You're the man, Dan
By DENNIS ROGERS, Staff Writer
Everyone else seems scared to say it, so I will: I liked Dan Rather, and I'm going to miss seeing him on the evening news.
I'm going to miss his soft heart. I'm going to miss that comfortable Texas twang that so irritated the East Coast intelligentsia. I'm going to miss his obvious delight at being in the middle of a big story instead of sitting safe in a New York studio. Nobody ever loved reporting from the eye of a hurricane more than Dan.
I think Dan was a great and worthy successor to Walter Cronkite. He brought passion to the job, something laid-back Tom Brokaw rarely displayed. And he had that beat-up old Southern face and ordinary-guy sensibility so lacking in perfectly precise Peter Jennings. I always thought Jennings was modeling the latest fashion in trench coats when he took to the field.
You probably feel differently.
Lord knows, the self-anointed media watchdogs have had a feeding frenzy over Dan's "retirement" this week. And the political right has been high-fiving his comeuppance like the sore winners they've too often been since Election Day.
Retirement? As Dan would say, let's shoot straight as a West Texas highway, partner: He was fired, canned, booted. Insert your own cliche here.
He was sent packing because staff members whose reporting he trusted betrayed him and his viewers. Dan was more than the anchorman at CBS News. He was also the managing editor, and it was his moral responsibility to take the shot when his people stepped in that big old cow pie over President Bush's National Guard service.
So be it. Stand-up leaders take the fall when the troops screw up. Or they should.
Was Dan biased?
Of course he was biased. You are, too, and so am I. Like Edward R. Murrow, the patron saint of broadcasters, Dan was biased against those who would exploit the poor and powerless. He was biased against political thugs and bullies, at home or abroad.
Good for him. Murrow would be proud. Ever see Murrow's "Harvest of Shame"?
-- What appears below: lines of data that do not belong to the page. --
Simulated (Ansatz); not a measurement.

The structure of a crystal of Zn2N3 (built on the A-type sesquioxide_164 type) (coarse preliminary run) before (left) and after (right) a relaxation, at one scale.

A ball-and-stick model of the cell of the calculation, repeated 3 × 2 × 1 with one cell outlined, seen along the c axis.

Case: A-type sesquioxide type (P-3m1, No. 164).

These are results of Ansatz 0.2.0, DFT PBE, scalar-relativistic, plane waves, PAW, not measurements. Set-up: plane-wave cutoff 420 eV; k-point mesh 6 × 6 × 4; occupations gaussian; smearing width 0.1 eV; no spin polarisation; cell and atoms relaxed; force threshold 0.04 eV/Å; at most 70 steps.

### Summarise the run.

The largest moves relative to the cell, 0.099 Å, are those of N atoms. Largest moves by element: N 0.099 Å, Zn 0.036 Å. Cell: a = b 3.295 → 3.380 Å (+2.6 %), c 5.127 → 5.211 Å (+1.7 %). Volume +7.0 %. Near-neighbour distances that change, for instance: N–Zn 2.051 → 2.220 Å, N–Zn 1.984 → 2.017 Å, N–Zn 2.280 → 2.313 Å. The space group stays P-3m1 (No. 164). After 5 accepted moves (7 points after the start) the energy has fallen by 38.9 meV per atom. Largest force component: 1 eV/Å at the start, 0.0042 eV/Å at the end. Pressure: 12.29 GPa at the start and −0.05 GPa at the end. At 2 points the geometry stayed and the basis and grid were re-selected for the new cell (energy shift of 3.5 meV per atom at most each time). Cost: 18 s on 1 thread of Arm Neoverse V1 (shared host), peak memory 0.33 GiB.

And good for Dan for reminding us of the real cost of sending Americans to war. While other networks reported casualty numbers and showed horrific pictures of death in Iraq and Afghanistan, Dan took a moment in every newscast to introduce us to our fallen warriors and to those who loved them.
The casualties were not just numbers to Dan; they were hometown football players and cheerleaders and kids with silly grins who liked to party and work on old cars. They were our future, and Dan's tributes reminded us how much we are lessened by their deaths.
Dan did that every night, and and every night we stopped what we were doing at our house and joined him in a moment of silence to honor our brave neighbors from Fort Bragg and Camp Lejeune.
And how did his enemies respond to such heartfelt emotion? They claim he did it to embarrass the president.
I find it hilarious and hypocritical that Dan's most passionate critics claim with a straight face that Fox News is the epitome of unbiased reporting. Anybody who thinks that has a unique definition of objectivity.
You served us well, Dan.
Courage.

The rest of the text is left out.